Sportfishing: Rockfish regulation changes are coming – what you need to know



This past week, the California Department of Fish and Wildlife published a news release titled “Big Changes to Sport Groundfish Regulations Coming in 2023.” This is their first public outreach with respect to management measures to reduce our take of copper and quillback rockfish in 2023 and beyond. It’s a response necessitated by recent stock assessment results on both species.

Regular readers may recall I’ve covered various aspects of this issue previously. So, here we go. Today there are several steps yet to be taken before such regulations become final, and what’s seen as the most likely path forward may yet see some changes in the forge. However, the basic plan is on the path to completion and can be seen at the end of the document at this link:

While we are already actively avoiding and releasing all copper and quillback rockfish, the official proposal is a 1-fish bag limit on each state-wide. This will help reduce waste, keep people out of trouble and scientific info flowing so the problematic science can be looked at with a sharper gaze. We want to know why what we see while fishing isn’t well reflected in recent stock assessments.


The objective of these new regulations is to cut our historic copper catch in half, and by even more for quillback up north. In order to get this done with the least amount of pain, managers worked with fleet and private boater reps to spot a path forward. Our state is divided into five coastal sub-regions for rockfish management. There are big-range species which are managed by federal processes and there are others which occur almost exclusively in state waters, like whitefish and sheephead.

These latter two are left to California to manage alone. Seasons will vary from region to region, just as seasons and depth regulations have for years now. What’s more, with the recovery of deep-water rockfish species like cowcod, we’re likely to see greater access out there, with less in the shallower waters where copper and quill are most abundant.

What’s in the works is some fraction of the year, somewhere between 5.5 months down south and 4.5 way up north in quillback country, without depth-based restrictions — an “all-depth fishery.” In addition, when the in shore waters are closed, a portion of that, up to 3.5 months depending on the region, will be open only to the take of non “Nearshore” groundfish.

Fishing in deep waters for “Shelf” and “Slope” groundfish complex species will remain open. So far, only commercial fishermen had to know, or at least look up which rockfish species were members of which management complex. In the inshore closed months, you won’t be able to have ANY rockfish aboard while fishing those waters for whitefish or bass, etc

Offshore, you’ll be able to possess any rockfish but those in the nearshore complex, a fairly short list. Fortunately, while it’s not uncommon to encounter small “shelf” fish inshore, it’s rare to see “nearshore rockfish” out deep, so the chances of catching the wrong ones out of season are pretty slim. And so, by now you’re thinking this is all pretty complicated, why me? Why do anglers and hunters get hit with so much complexity, time and again? The truth is, WE FISHERS MAKE THE FISHING REGULATIONS COMPLICATED.

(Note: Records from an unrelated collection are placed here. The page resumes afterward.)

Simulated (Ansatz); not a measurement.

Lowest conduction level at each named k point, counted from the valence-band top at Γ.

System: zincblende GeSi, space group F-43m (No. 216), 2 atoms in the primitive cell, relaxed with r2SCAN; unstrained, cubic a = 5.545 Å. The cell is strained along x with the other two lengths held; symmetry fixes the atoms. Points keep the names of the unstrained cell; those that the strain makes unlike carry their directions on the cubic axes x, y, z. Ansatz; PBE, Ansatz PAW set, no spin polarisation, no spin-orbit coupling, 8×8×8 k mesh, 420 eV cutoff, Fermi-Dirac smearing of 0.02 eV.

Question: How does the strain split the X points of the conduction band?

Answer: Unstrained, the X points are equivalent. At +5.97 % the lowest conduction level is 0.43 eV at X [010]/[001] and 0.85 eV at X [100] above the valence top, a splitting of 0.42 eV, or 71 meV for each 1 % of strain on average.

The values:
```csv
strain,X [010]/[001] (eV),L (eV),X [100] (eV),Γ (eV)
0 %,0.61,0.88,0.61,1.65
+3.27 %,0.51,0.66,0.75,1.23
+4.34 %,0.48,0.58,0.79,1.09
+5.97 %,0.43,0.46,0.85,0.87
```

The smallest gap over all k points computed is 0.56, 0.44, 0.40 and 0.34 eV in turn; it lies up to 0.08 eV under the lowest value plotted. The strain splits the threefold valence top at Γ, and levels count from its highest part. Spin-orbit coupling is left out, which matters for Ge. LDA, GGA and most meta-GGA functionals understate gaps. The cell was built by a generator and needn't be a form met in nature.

Certainly, the wardens have an easier time with simpler regs. Environmental groups like simple wins that simply shut down all fishing, rather than figure out what fishing can still be done while protecting those fish we’re required to by law. The plain fact is the simple solution to cutting copper catches in half would be to cut the fishing season in half, and just leave it at that. We’d lose access to all groundfish, not just coppers and quillback.

With the simple solution, the sport fleet would shut down and never recover. The public would lose most of their access, except from shore or private boats — most of that too, as many folks would shine on having one. License sales would plummet, tourism would suffer too, and everything else it supports along with it. WE make the regulations complicated, in winning back access otherwise lost.

Many Marine Protected Areas (MPAs) allow the take of pelagic species because we asked what MPAs could protect and why prevent fishing for those species that closed areas don’t protect anyway. It’s a sure bet environmental groups would prefer an unequivocal win for their supporters, like the no-fishing Footprint State Marine Reserve (SMR).

There, when tuna forage over the 152, you can’t fish them, despite the fact the closure was to protect deep-water reef fishes. Split State Marine Conservation Areas (SMCA) like the Farnsworth SMCA/SMR, allowing some fishing in the SMCA section aren’t complicated like that because that’s what the wardens, or environmentalists, wanted.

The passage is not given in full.